Archival Description from a Distant View

Peter Horsman

Netherlands Archives School
International Council on Archives Committee on Information Technology, chair


This paper is about looking at archives and records [1] from a distant position; it is about abstraction by modelling, and about founding archival description on abstract models. Models, which can be used for more than designing archival description alone, but also for better understanding appraisal and other archival methods. It is about the application of archival standards, and eventually about seeking global archival concepts - concepts that archivists all over the world should share, rather than stressing national particularities.

Consequently, this paper might be somewhat abstract, the reader be warned.

I will try to bring together some of the current ideas around archival description, including those of contents, form, context, structure and meta data. I’ll speak about archival constructs as well. Most of these concepts one finds in the conference program, and likely other papers explain these issues better than I can do. I consider my task to stay at a global level, that’s where I feel most comfortable.

I will build my paper upon the generic data model of the archival fonds and its context on which the ICA Committee on Information Technology is working. I will not get into the details of the data model, but rather focus on the archival theoretical concepts underlying it. The model itself was intended to support ISAD compliant database design, and this links my paper to archival standards.

Archival Description

What, then, is archival description, or rather, what are the objects we describe - the sources of the knowledge this conference is about - and that archivists want to control intellectually and administratively. Let us have a look first at the real world of records.

What is it that archivists describe: single sheets of papers, such as letters, or single pages in a volume? Or rather volumes, bundles or folders as a whole? Or is it a series of volumes? Or an entire fonds. Or do we describe the context of the fonds and its records, such as the record creating organisation and its functions and competencies. Or do we even include the context of the records creator into the real world to be caught into our descriptions.

The Problem

In 1993 in an article in Archivaria David Bearman criticised the little progress archivists had made by that time in developing automated systems for archival description. "Indeed", he said, "the history of archival automation has not been a story of great successes." Archivists had not been able to adequately use the tools of information science. [2]

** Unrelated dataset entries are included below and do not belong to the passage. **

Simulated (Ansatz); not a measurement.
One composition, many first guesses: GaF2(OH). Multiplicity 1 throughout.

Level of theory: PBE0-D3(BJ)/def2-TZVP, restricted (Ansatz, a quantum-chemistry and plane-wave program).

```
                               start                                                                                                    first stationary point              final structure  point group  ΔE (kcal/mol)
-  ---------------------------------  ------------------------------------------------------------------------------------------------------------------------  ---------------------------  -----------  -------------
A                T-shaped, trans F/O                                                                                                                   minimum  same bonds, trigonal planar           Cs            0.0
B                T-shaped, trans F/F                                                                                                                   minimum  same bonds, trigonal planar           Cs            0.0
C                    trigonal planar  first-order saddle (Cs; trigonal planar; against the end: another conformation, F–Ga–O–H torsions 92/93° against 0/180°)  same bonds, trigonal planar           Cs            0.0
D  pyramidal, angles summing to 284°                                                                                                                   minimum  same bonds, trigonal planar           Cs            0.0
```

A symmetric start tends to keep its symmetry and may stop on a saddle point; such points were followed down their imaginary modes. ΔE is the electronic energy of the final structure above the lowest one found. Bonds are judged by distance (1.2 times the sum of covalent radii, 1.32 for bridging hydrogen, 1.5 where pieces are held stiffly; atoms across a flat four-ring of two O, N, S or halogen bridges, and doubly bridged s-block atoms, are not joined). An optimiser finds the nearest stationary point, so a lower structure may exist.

I am not too sure that since Bearman wrote this, really much progress has been made. Certainly, since 1993 much work has been undertaken to establish archival standards for description, such as at the international level ISAD(G) and ISAAR(CPF), or at national levels may be mentioned the Canadian Rules for Archival Description. Concerning computer applications, all over the world archivists are breathless trying to adopt new technologies for controlling records, inventing new techniques, such as Encoded Archival Description. But how innovative are these initiatives?  Do they really bring archival practice forward into the information age? Or is it just old wine in new barrels?

Let us put ourselves the question: [3] aren’t archivists trying to catch the tiger by the tail, in stead of riding the beast? It is, like in 1993, looking at documentary standards, borrowing techniques from librarians, rather than looking at recordkeeping systems and records creating processes. It is still the conceptual thinking of MARC, and still far from archival description for the new millennium.

The Kernel

Let me try to make these points clear, where its all about.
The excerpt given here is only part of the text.